The former hotdog vendor, mayoral candidate and prison inmate files for Jewell Williams's seat in the state House.

T. Milton Street,  a former hot dog vendor, mayoral candidate and prison inmate who first got elected to the state House in 1978, will appear on North Philadelphia ballots next month with a shot at joining the legislature again.

Street submitted nominating petitions Monday with enough signatures to win an independent spot in the April 24th special election, to fill the House seat vacated by Jewell Williams, now the city sheriff.  Street's candidacy is still subject to challenge, but he cleared the first hurdle by collecting more than 335 signatures and turning them in to the state Election Bureau in Harrisburg.

Street, 72, had initially sought the Democratic nomination for the seat but he gave up that race in favor of running as an independent, which could allow him to serve the remaining seven months in Williams's two-year term. His special election opponents, chosen by the ward leaders of the respective parties, are Democratic ward leader Gary Williams, 57 (no relation to Jewell), and Republican Steven Crum, 50, an actor.

Street, the colorful brother of former Mayor John Street, served a two-year term in the state House in 1979-80 and won a four-year term in the state Senate in 1980.  He might have had the job for life, but he changed parties from Democrat to Republican and was trounced when he sought re-election in 1984.

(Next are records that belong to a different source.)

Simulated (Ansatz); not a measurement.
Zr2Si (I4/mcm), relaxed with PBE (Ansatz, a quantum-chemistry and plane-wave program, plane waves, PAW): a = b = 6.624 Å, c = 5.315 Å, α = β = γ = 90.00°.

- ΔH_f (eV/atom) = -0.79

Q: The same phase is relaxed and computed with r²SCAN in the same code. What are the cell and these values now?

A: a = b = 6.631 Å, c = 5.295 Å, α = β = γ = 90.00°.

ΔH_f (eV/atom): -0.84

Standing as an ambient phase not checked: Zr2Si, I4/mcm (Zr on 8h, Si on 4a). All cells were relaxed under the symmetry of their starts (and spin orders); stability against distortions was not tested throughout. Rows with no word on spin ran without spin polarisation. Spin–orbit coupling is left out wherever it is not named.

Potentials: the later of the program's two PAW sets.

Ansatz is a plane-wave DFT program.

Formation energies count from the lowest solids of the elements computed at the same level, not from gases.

Fresh off a federal prison term for failing to file tax returns after raking in money as a business consultant while his brother was mayor, Milton Street ran in the mayoral primary last May and won 25 percent of the citywide vote against Mayor Nutter.

"If I win I go straight to Harrisburg," Street said in a telephone interview Tuesday. He said he was sorry to be missing the legislature's current fight over voter ID requirements.  "That's about Obama, not anything else," he said. But if elected, he said he would weigh in strongly against proposed cuts in education and social programs.